How to Argue
Every couple fights sometimes, it’s normal. But why is it that some couples can bounce back from an argument while others end up full of resentment and eventually break up? It’s simple, like everything in life, arguing has rules. Here are a few basic things to remember when you’re mad:
No personal jabs
This should be obvious, so why do people result to personal attacks in heated moments? Yelling out “you’re just like your mother” won’t help to resolve anything. If you know your girlfriend well, you know what will hurt her. In a moment of anger you might want to take that jab, but you might be opening a wound that will never properly heal.
Again, this should be obvious. It doesn’t help anything, and can only make your argument worse. Don’t go there.
Don’t bring up past arguments
The key to resolving an argument is to stick to the issue at hand. Re-opening past wounds doesn’t help heal present ones. If you’re upset about something, talk about that. Everything else is irrelevant.

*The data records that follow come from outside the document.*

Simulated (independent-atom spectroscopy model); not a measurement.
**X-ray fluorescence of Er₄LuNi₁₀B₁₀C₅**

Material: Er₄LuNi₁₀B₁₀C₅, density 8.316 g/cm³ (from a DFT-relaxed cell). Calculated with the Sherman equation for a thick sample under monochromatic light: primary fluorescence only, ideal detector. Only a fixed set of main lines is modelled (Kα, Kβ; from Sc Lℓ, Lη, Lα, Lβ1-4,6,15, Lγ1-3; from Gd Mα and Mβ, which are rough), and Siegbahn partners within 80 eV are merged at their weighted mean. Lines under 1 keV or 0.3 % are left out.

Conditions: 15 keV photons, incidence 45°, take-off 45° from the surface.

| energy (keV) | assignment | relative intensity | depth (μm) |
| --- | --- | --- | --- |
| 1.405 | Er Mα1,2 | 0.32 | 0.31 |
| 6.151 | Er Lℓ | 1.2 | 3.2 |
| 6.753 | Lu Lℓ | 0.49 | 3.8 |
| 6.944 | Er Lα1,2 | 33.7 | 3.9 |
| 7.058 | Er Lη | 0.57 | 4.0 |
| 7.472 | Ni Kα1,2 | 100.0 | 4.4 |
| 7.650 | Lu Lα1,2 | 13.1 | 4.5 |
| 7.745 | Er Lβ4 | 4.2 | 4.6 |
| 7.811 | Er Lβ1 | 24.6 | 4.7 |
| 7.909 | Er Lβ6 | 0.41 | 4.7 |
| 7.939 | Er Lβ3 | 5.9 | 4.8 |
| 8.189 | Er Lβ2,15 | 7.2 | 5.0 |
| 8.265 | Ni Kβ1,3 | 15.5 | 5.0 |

Instead of approaching your girlfriend with an attack about her behaviour, why not just tell her that your feelings are hurt, and why? There’s a big difference between “you always do this” and “it hurts me when you do this, it makes me feel like you don’t care.” In the first instance she will respond defensively, denial and anger will ensue. In the second instance she will be more open to listen to what you have to say, and more willing to change her behaviour.